I also just quietly initiated a minor “typocalypse” (https://github.com/JuliaLang/julia/pull/36208). This is the long-promised and overly-dramatically-named event in which we intentionally make some inferred types less precise. All it does is reduce the maximum number of method matches type inference recurs into at each call site from 4 to 3. PkgEval and the test suite revealed that the impact of this is fairly minimal, but you still might see some @inferred tests start to fail. I really think we need to do this though, and here is why:
Compiler performance is very sensitive to this parameter. Reducing it to 2 or 1 is much better still for latency, but probably too dramatic a change to our inferred types to do all at once. Increasing it to 5 or 6 can easily cause builds to start to run nearly forever.

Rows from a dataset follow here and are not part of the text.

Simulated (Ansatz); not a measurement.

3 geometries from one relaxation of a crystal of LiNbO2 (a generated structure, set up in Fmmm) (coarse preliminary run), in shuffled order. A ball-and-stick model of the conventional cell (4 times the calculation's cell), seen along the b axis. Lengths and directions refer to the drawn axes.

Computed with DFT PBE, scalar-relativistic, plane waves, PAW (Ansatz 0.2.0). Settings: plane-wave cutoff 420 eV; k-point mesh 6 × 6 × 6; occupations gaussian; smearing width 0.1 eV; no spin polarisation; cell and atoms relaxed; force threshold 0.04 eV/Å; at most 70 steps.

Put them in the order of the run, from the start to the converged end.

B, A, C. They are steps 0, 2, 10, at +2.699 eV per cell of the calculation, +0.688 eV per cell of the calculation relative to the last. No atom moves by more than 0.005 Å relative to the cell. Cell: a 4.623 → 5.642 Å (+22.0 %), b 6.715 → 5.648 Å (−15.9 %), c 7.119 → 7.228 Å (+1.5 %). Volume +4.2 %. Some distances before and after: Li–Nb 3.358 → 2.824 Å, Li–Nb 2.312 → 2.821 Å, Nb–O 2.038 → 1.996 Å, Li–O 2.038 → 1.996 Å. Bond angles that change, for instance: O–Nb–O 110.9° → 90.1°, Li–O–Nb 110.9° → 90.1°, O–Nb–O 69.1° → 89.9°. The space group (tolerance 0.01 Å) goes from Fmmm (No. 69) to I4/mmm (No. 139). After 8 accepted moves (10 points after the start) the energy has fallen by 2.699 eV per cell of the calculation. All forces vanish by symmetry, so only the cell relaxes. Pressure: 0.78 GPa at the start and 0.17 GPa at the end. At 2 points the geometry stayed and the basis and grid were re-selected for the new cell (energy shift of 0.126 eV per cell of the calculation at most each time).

This is a really bad parameter to depend on to get the types or performance you need. If you load a package that adds another method, or somebody decides to split one method into two in a package upgrade, poof there goes your type. So it’s much better to find these cases and instead use type declarations or other code rearrangements to get the same effect. We can probably also improve inference precision in other ways (e.g. https://github.com/JuliaLang/julia/pull/36366), and those other ways are usually more efficient.
As usual, file issues if you hit problems and we can try to mitigate them.
Would you or someone else mind clarifying a bit on what is meant by “maximum number of method matches type inference recurs into at each call site”? This isn’t the same as union splitting, right?
Is this the optimization whose limit changed?
julia> struct A end; struct B end;; struct C end; struct D end; struct E end;
julia> f(::A) = 1; f(::B) = 2; f(::C) = 3; f(::D) = 4;
julia> let R = Ref{Union{A,B,C,D,E}}(A())
@btime f($R[])
end
2.250 ns (0 allocations: 0 bytes)
1
julia> f(::E) = 5;
julia> let R = Ref{Union{A,B,C,D,E}}(A())
@btime f($R[])
end
13.666 ns (0 allocations: 0 bytes)
1
Do you have any thoughts on the feasibility of having parameters like this, the union splitting limit, the tuple limit, etc. be locally modifyable? i.e. either in a block with some macro invocation or at the module level? Would the new compiler pass machinery make such an approach more possible?
Thank you and all the other compiler devs for your hard work!
@Mason Yeah, my understanding is also that it’s not union-splitting. This is more about using the method signatures existing in the method table in inference. So, I don’t think Union{A,B,C,D,E} is required for showing the difference in the behavior:
Your work in this area is extremely appreciated!!!
could you report numbers what the “typocalypse” change does with TTFP? So you reported the improvement from 19.8 to 10.9 but we are eager to hear what “typocalypse” brings us
Clarifying question: this should not affect code with concrete types (as inputs to inference) and type stable functions, correct? It is only about giving up on heroic efforts made by the compiler to infer types just becase the current state of the methods table allows it.
When an argument’s inferred type is a Union, that triggers a different path that splits the signature before looking up method matches. That’s limited by a separate parameter union_splitting, which is still 4, so we will still convert up to 4 union cases into branches. If the argument type is Any and there are 4 methods, we will not convert it to branches. Sometimes that’s also referred to as “union splitting” but it’s kind of a misnomer since there is no union.
Yes I think there will eventually be something like that. Keno and others have been working on making the compiler less stateful so it’s easier to run with different settings.
In performance-sensitive code I imagine you’ll want concrete types for everything, and in that case this should have no effect.
Sorry if this is clear, but I have very little knowledge about this. I am concern with some functions of my package SatelliteToolbox.jl. I have, for example, a function called rECEFtoECI that have a lot of definitions like:
It shouldn’t be, if the Val types are always constant. With that many methods, you were probably over the threshold already anyways, so I can’t really imagine this change making a difference here.
Oh! Thanks! I think I understand now. Every time a function like this is called, the parameters are constants. However, I saw that the PR was merged and I can test using the nightly builds.